Serbia plans to halt production at the loss-making Smederevo steel mill next month and send most of its 5500 workforce home with reduced salaries until after the company's sale expected in September, a government official said on Monday.
The government last December bought back the loss-making plant from U. S. Steel for a nominal US$1 to avert closure.
"One furnace was idled by the U. S. Steel before it left, we will likely have to idle the second one in July and the management will also likely halt the roll mill to cut losses," a government official who asked not to be named told Reuters.

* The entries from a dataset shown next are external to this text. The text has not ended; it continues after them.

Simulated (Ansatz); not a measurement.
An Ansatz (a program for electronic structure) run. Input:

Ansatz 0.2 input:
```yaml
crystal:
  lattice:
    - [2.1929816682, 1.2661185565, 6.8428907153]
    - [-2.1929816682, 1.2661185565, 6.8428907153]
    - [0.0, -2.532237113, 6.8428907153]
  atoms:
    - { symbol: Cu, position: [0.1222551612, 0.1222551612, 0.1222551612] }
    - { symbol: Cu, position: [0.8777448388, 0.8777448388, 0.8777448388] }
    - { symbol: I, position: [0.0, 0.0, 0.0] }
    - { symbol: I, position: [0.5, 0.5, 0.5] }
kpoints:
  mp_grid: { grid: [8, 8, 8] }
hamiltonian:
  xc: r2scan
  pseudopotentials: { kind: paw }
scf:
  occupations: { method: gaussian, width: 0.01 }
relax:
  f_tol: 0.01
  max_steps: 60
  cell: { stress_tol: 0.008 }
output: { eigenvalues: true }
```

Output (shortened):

The Belgrade-based Vecernje Novosti daily also quoted Predrag Umicevic, the plant's chairman of the board as saying that the move is aimed at cutting losses amidst weak demand and that about 5000 workers will be sent home with wages cut to 60%.
Belgrade offered the plant for sale in April and said that Luxembourg-based United Pilsen SA, Ukraine's Donetsksteel Group and the Russian Ural Mining and Metalurgical Co were considering a bid.
The Serbian government has extended the deadline for bids twice, last time on 11 June, saying it was prompted to do so by the participants in the tender. It set a new deadline for 10 September.
The government official said that the Smederevo steel mill may not be restarted until the potential sale to a strategic partner in September.
U.S. Steel bought the then-bankrupt Smederevo's Sartid steel mill in 2003 for US$33 million, decided to leave the Balkan country as the plant has been running well below annual capacity of 2.4 million tonnes for five years.
The sale of the Smederevo steel mill would ease pressure on Serbia's budget after the International Monetary Fund froze a €1 billion (US$1.25 billion) standby deal with the European Union candidate country in February over its inflated spending and public debt.
But the failure to sell the mill would put an additional burden on the new Serbian government that should be formed following inconclusive parliamentary vote in May.
Former President Boris Tadic's pro-Western Democrats and the Socialists, led by outgoing interior minister Ivica Dacic, failed again last week to agree on a renewed coalition that will have to fight economic downturn and unemployment of more than 24%.